Since tokio
seems set to replace the way we do IO in Rust, I think we should
take the time to reflect on the mistakes of the past and see if we can use this
as an opportunity to correct them.
To me, there is one thing in particular that sticks out as a mistake -
io::Error
is a horrible error type that is extremely difficult to handle
correctly, and it spreads horrible error-handling through anything it touches.
To justify this assertion, let’s look at Rust when error-handling is done right.
Error handling in Rust - the ideal
Rust’s enum
s offer a perfect solution for describing the return types of
functions that can fail. More generally, if a function can result in any of n
different kinds of thing, you should use an enum with n
variants for its
return type. For an example, take HashMap
's get
method:
fn get(&self) -> Option<&T>
When we try to get something from a hash map, there are two different things
that can result. Either we have an item corresponding to the given key (and we
return Some(&item)
), or we dont (and we return None
). The Option<&T>
return type faithfully represents the semantics of the function and forces us
to handle all, and only, those possibilities that can result from calling it.

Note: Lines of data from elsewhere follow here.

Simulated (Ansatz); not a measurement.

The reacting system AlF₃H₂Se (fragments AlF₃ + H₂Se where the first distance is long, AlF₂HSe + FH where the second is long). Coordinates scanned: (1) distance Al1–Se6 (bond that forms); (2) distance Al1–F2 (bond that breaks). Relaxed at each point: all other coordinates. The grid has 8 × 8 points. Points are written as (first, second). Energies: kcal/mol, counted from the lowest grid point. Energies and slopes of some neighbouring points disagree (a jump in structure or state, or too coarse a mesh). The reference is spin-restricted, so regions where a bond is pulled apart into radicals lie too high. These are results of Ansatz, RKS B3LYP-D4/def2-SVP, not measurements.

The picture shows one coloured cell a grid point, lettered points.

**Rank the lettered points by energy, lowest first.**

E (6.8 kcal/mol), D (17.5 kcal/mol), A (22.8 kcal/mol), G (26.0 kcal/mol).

To appreciate how beautiful this is, have a look at this method in action:
match hash_map_of_ints.get(key) {
Some(23) => ..,
Some(..) => ..,
None => ..,
};
Now contrast this with javascript:
switch(hash_map_of_ints[key]) {
case 23: ...
case "lol i'm a string": ...
}
Javascript doesn’t force us to consider the possibility that the map doesn’t contain the key. It also allows us to handle absurd cases such as a map of ints containing a string. This is called dynamic typing, and it sucks,
Another Rust type that does error handling properly is SyncSender
.
Suppose I try to send some value val
on a SyncSender
. There’s 3 things this
can return:
Ok(())
Err(TrySendError::Full(val))
Err(TrySendError::Disconnected(val))
Note that, even though this a two-tiered enum where the error is a separate
type, the return type still manages to capture the semantics of the function.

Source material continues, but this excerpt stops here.